Hi everybody,
we're discussing in #5684 whether we can stop sanitizing nicknames in the bridge descriptors that we publish here:
https://metrics.torproject.org/data.html#bridgedesc
The sanitizing process is described here:
https://metrics.torproject.org/formats.html#bridgedesc
When we started making sanitized bridge descriptors available on the metrics website we replaced all contained nicknames with "Unnamed". The reason was that "bridge nicknames might give hints on the location of the bridge if chosen without care; e.g. a bridge nickname might be very similar to the operators' relay nicknames which might be located on adjacent IP addresses."
This was an easy decision back then, because we didn't use the nickname for anything. This has changed with #5629 where we try to count EC2 bridges which all have a similar nickname. So, while we don't have that information, there'd now be a use for it. Another advantage of having bridge nicknames would be that they're easier to look up in a status website like Atlas (which doesn't support searching for bridges yet). We should re-consider whether it still makes sense to sanitize nicknames in bridge descriptors or not.
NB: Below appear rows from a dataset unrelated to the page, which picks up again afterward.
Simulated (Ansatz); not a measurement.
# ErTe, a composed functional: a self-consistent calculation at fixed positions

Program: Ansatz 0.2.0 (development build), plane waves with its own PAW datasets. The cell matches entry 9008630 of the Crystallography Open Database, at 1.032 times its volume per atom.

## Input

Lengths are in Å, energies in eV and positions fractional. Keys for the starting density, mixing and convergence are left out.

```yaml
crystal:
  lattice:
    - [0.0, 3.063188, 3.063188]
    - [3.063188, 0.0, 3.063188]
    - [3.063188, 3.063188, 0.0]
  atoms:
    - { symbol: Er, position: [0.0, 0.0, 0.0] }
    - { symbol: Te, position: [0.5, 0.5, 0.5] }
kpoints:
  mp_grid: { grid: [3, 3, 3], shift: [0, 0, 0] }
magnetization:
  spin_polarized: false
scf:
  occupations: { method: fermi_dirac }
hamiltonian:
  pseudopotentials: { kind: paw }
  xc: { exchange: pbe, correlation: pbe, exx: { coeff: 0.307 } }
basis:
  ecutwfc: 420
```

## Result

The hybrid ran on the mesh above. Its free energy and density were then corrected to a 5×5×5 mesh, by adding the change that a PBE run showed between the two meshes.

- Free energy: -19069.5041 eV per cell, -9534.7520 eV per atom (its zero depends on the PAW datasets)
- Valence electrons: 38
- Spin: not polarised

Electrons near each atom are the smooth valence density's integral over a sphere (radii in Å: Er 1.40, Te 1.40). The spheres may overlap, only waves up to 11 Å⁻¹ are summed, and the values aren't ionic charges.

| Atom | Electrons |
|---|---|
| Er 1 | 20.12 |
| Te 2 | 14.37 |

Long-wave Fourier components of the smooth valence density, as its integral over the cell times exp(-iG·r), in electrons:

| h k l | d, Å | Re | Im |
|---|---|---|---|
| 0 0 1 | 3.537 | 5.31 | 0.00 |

Regarding the reasoning above, couldn't an adversary just scan adjacent IP addresses of all known relays, not just the ones with similar nicknames? And are we giving away anything else with the nicknames?
It would be great to get some feedback here whether leaving nicknames in the sanitized descriptors is a terrible idea, and if so, why.
If nobody objects within the next, say, two weeks, I'm going to make an old tarball from 2008 available with original nicknames. And if nobody screams, I'll provide the remaining tarballs containing original nicknames another two weeks later.
Thanks! Karsten